Pytorch dataloader pixel color histogram yields different results for shuffle=True/False

FelGC · January 31, 2022, 9:47am

In Pytorch, when analyzing the color histogram e.g. of the MNIST dataset using the pytorch data loader, it yields different results when shuffle is True/False. In fact, setting shuffle==True returns the correct result, whereas shuffle==False does not. Both versions (True/False) are supposed to return the set of data objects (i.e. the entire data set)

import torch
import torchvision
import torchvision.transforms as transforms
from tqdm.notebook import tqdm

transform = transforms.Compose([transforms.ToTensor()])
data_set = torchvision.datasets.MNIST(root="./", train=True, download=True, transform=transform)
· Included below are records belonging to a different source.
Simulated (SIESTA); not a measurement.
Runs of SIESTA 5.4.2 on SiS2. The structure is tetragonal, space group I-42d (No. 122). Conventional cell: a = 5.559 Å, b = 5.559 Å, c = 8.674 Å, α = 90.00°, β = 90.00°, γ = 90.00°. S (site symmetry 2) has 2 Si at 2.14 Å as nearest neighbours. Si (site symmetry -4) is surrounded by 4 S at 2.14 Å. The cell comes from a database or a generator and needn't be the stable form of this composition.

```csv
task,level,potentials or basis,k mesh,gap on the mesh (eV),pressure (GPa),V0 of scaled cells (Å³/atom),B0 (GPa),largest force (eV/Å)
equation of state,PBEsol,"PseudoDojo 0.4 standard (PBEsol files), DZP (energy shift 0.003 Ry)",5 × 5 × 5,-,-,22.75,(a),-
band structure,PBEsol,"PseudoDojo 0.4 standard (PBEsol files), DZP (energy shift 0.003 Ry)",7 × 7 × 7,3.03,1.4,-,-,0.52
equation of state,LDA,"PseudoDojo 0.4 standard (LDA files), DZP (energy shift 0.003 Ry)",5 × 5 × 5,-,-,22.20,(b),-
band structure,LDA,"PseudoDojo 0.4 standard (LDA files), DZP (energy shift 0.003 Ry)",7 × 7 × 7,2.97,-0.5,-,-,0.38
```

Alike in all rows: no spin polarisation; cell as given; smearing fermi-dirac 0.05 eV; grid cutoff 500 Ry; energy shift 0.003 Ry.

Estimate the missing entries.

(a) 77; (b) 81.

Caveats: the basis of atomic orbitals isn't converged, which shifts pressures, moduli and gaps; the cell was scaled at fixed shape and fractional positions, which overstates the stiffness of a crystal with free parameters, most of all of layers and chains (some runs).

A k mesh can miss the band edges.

dl_random = torch.utils.data.DataLoader(data_set, batch_size=1, shuffle=True)
dl_fixed = torch.utils.data.DataLoader(data_set, batch_size=1, shuffle=False)

bins = 255
hist2 = torch.zeros(bins)
for data, labels in tqdm(data_set):
    hist2 += torch.histc(data, bins=bins, min=0, max=1)
  
for name, dl in [("fixed",dl_fixed), ("random",dl_random)]:
  bins = 255
  hist = torch.zeros(bins)
  k = 0
  for data, labels in tqdm(dl):
      hist += torch.histc(data, bins=bins, min=0, max=1)
  print(name, (hist-hist2).abs().sum())

Running the above codes prints e.g.:

>>> fixed tensor(0.)
>>> random tensor(40.)

Why does it not yield the same results (“tensor(0.)”)?

ptrblck · January 31, 2022, 9:58am

The difference is caused in the large number in hist[0] and hist2[0].
The default float32 dtype can represent integers between 0 and 16777216 exactly but starts to round for larger (or smaller negative integers) as:

Integers between 2**24=16777216 and 2**25=33554432 round to a multiple of 2 (even number)
Integers between 2**25 and 2**26 round to a multiple of 4
…
Integers between 2**n and 2**n+1 round to a multiple of 2**n-23

as given in this Wikipedia article.

As you can see in your code, hist[0] will contain values >2**25 so will necessarily apply rounding during the accumulation.
Since the order of operations is not equal, you can’t expect to see the same results when shuffling is enabled or disabled. Use float64 to compare such large numbers instead (or long int etc.).
Initializing hist as:

hist = torch.zeros(bins).double()

gives a zero difference.

FelGC · January 31, 2022, 10:07am

Thank you very much, that is exactly what happened! I appreciate the rapid help and answer!